My name is Caitlin Craigie and I am a Future Me graduate in Corporate Banking.
I joined ASB in February 2015, having previously studied law and science at Victoria University. Having been raised in Christchurch, becoming an Aucklander was a somewhat controversial life decision but having thoroughly enjoyed my first year here, I am confident that I made the correct call. One aspect of the graduate programme that has really stood out for me has been the focus on professional development, and so I would like to share my personal experiences.
Each year the graduates receive the profiles of ASB staff throughout the business that have volunteered to give their time to mentor a graduate. Having a mentor has given me the opportunity to learn more about other areas of the bank, to have my thinking challenged, to map out my short-term and long-term career ambitions, and ask candid questions with confidentiality assured. We are encouraged to seek out multiple mentors so that we can find the ones that we click with best.
One aspect of working in a large organisation that can be challenging is being able to keep track of all the names and faces. One incident that motivated me to seek advice on this issue was when a colleague in the elevator asked me to send him a copy of a report I had written, only for me to agree and then later realise typing “male, 40s, brown hair” into the Outlook recipients bar probably wasn’t going to find me his name! You can bank on the fact that a minor sleuth mission ensued to reveal his identity. My mentor was able to provide practical strategies for recalling names, suggested staff members with a strong networking record who might have additional tips, and informed me of tools that could be useful such as internal organisational charts.
The Shared Learning Project
In the first year of the programme, all Future Me graduates participate in a Shared Learning Project (SLP). We split into teams and seek to respond to a specific question/challenge raised by a stakeholder in the business. We are given three months to plan, research, suggest a solution and present this to the Executive Leadership Team (ELT).

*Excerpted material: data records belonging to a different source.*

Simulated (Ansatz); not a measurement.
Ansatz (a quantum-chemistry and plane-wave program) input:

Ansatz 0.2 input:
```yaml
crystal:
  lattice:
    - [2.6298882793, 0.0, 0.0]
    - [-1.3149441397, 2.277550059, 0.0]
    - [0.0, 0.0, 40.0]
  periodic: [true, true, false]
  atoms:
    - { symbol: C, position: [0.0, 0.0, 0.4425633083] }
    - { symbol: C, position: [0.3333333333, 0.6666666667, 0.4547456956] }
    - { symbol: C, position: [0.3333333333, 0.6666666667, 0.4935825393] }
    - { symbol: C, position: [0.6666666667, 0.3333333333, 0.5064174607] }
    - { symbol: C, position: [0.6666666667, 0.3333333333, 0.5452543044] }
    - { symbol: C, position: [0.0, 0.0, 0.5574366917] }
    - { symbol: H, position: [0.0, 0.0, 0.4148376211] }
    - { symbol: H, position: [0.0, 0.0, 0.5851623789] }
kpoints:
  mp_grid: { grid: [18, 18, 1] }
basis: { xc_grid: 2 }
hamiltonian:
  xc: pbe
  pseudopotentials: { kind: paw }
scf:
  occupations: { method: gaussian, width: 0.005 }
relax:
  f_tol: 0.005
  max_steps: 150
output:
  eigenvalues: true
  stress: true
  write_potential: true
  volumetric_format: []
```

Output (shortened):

In many regards the process is considered to be as important as the response. During my own project, I learnt so much about how the business operated as I interviewed around 20 people across the business about the current tools and projects they have that were relevant to our project’s aim. Upon reflection, my biggest takeaway was the power of collaborating rather than competing. Our response was far stronger when we moved away from proposing an entirely new initiative and instead proposed a strategy that incorporated many of the current initiatives.
The SLP was also a great way to learn more about ourselves as individuals. The learnings ranged from the speed at which we prefer to make decisions to our tendency to veer towards big-picture thinking versus honing in on the details. As team leader, I had to learn to balance my own personal preferences with those of the wider team. For example, even though my natural approach is to discuss topics and make the associated decisions in quick succession, I needed to instead summarise the discussion and give the team longer to mull over the options.
Only through receiving feedback during our dry runs for our presentation did I learn of my tendencies to violently gesticulate (and the associated risk of literal eye contact) and talk rapidly enough to consider rapping as a fall-back career path. This reinforced the importance of extensive preparation and we were very pleased to receive positive feedback from the ELT in our final presentation.
Training and off-sites
Each Future Me graduate is provided with an introduction to the major systems used by ASB, as well as additional training following discussions with our managers. Having come from a non-commerce background, I was pleased with the targeted training ASB provided me to help remove the angst out of finance.
Every six months the graduates participate in full-day off-sites. The agenda of these off-sites can range from sharing our experiences, to mapping out our personalities, to soft skill training on topics such as running effective meetings.
I have really benefitted from these professional development processes, and they don’t even touch the surface of the opportunities we have at ASB. We’re continually given chances to grow and develop our skills; whether that’s through challenging rotations, attending industry conferences or even being challenged in our thinking as we discuss new ideas. Thanks to ASB and the Future Me community for making this all possible.